Longhorn version: master-head
Installation method (e.g. Rancher Catalog App/Helm/Kubectl): kubectl
Kubernetes distro (e.g. RKE/K3s/EKS/OpenShift) and version: v1.28.2+k3s1
Volume names: vol1

Additional context

Can reproduce on v1.5.x-head

The text was updated successfully, but these errors were encountered:

innobead · 2023-10-31T11:06:25Z

@chriscchien Is this a regression from 1.5.1/1.4.3? or an existing issue?

innobead · 2023-10-31T11:46:55Z

@PhanLe1010 Please help check this.

chriscchien · 2023-10-31T12:30:47Z

@chriscchien Is this a regression from 1.5.1/1.4.3? or an existing issue?

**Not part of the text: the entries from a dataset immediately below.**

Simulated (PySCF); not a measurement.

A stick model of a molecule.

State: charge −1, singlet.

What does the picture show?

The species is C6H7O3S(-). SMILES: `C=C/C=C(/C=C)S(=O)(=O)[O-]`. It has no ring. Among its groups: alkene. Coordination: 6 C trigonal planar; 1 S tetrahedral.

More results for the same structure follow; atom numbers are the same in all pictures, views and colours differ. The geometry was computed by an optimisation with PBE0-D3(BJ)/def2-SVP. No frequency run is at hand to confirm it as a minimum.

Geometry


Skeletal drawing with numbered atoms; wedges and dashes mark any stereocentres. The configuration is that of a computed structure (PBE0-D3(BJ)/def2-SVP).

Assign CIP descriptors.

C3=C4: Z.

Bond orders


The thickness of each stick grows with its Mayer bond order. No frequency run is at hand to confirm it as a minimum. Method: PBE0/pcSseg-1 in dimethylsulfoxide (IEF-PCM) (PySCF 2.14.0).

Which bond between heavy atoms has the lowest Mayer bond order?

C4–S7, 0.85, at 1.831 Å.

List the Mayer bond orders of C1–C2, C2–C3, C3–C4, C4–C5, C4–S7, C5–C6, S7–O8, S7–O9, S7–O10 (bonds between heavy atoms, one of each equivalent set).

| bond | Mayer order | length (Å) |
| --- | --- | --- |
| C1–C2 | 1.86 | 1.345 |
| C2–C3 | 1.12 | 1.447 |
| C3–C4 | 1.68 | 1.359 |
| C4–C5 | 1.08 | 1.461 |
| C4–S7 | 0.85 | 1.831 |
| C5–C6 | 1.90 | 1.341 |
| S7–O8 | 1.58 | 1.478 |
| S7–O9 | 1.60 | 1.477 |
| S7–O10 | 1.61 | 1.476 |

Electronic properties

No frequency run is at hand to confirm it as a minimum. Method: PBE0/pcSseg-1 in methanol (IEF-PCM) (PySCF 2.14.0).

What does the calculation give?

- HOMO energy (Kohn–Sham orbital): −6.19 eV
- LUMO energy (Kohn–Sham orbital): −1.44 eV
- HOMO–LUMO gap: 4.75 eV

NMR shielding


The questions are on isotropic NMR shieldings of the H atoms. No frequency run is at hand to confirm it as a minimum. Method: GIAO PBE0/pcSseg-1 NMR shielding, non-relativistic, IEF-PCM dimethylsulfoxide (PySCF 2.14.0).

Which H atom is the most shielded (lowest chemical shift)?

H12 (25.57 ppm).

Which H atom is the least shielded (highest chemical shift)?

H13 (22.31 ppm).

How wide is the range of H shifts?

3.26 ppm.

It's a regression, we had a manual test case include this scenario.

PhanLe1010 · 2023-10-31T22:57:58Z

Looks like this is not a regression as I am able to reproduce it in v1.4.3 by:

Deploy Longhorn v1.4.3
Deploy previous version of engine image (For example longhornio/longhorn-engine:v1.4.2)
Create a volume and change the engine image to previous one, attach it to a node.
Upgrade engine image to longhornio/longhorn-engine:v1.4.3
Immediately delete any replica with previous version of engine image (longhornio/longhorn-engine:v1.4.2)
The volume kept in degrade state and upgrading state forever

In the current implementation, we don't continue the live engine upgrade when the volume is unhealthy (degraded) https://github.com/longhorn/longhorn-manager/blob/b810121b33789d145f220bfd0e41102a7801a354/controller/volume_controller.go#L2735C1-L2739C1. User would need to detach/reattach the volume to get out of this situation.

Maybe we can keep this ticket to see if we can make improvement but I think this one is not a regression/release blocker

PhanLe1010 · 2023-10-31T23:52:30Z

Regarding to the error:

[longhorn-manager-fxtsp] time="2023-10-31T23:25:30Z" level=error msg="Failed to run engine live upgrade" func="controller.(*EngineController).syncEngine" file="engine_controller.go:323" controller=longhorn-engine engine=testvol-e-0 error="failed to live upgrade image for testvol-e-0: proxyServer=10.42.251.72:8501 destination=10.42.251.72:10010: failed to get server version: rpc error: code = Unknown desc = failed to get version detail: rpc error: code = Unavailable desc = connection error: desc = \"transport: Error while dialing: dial tcp 10.42.251.72:10010: connect: connection refused\"" node=phan-v500-pool2-d3e1c5d8-9qxsq

After instance-manager successfully replaced the engine process on old port with new port, looks like the engine controller was trying to resync the engine CR and retry the upgrade again but it wasn't aware that the engine already moved to a new port (the port 10021 in my case). So the retry failed. After some time, the engine monitor updates the port to the new port so the engine controller eventually realizes that it already successfully upgraded the engine.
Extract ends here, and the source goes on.